Declared as a National Park in October 2009, Khadimnagar National Park encompasses 678.80 hectares of hilly land. It is located about 15 km from Sylhet city in Khadimnagar Union of Sylhet Sadar Upazila. Khadimnagar is surrounded by six tea gardens.
About three quarters of the Park is planted mixed evergreen forest, and the rest is degraded hills with grasses. The plantations of the park are gradually restoring forest. The National Park is naturally protected by tea gardens on three sides and on the other side is Sylhet cantonment. Unlike many other forests in Bangladesh, the tree cover in Khadimnagar has increased in recent decades. Once largely bamboo jungle, in the early 1960s the Forest Department planted trees such as Teak (Tectona grandis), Champa (Michelia champaca), Mahogoni (Swietenia mahagoni), Jarul (Lagerstroemia speciosa), Arjun (Terminalia arjuna), and Amloki (Emblica officinalis). A diversity of commoner forest wildlife is present, including globally threatened Capped Langur and a population of nationally scarce Kalij Pheasant.

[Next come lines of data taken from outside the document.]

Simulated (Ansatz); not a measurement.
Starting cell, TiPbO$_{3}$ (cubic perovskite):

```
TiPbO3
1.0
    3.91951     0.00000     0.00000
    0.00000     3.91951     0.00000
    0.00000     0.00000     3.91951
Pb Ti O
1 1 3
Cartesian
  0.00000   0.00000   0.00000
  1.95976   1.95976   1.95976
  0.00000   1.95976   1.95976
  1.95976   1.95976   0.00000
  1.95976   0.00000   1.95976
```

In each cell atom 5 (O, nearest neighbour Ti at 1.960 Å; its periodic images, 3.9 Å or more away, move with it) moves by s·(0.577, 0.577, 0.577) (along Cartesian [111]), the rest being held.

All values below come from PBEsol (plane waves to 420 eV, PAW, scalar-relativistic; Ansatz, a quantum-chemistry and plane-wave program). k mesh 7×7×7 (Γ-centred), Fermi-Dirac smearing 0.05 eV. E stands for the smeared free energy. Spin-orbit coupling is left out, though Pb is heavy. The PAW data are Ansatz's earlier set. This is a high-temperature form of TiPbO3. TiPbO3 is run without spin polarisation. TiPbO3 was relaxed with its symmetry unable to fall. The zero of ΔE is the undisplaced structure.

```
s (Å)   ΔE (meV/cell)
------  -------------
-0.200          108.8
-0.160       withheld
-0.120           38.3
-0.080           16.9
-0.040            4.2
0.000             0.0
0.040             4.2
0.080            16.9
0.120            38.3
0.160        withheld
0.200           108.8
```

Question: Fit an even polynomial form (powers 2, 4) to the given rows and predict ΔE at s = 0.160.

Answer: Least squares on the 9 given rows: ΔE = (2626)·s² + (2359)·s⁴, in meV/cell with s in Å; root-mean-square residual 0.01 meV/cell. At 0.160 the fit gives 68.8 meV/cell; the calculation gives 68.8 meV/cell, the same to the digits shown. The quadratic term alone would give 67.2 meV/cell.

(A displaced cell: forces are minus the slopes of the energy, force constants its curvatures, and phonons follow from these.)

Inside and adjacent to the National Park lives a Laleng ethnic community known to outsiders as Patra, derived from the Bangla pathor or pator meaning stone (laleng means stone in the community’s own language). Like many ethnic communities they traditionally depend on forest, but this has costs – for example they traditionally cut trees to make charcoal. The CMC works with this and neighboring communities to change their fuel use to sustainable sources and more efficient stoves.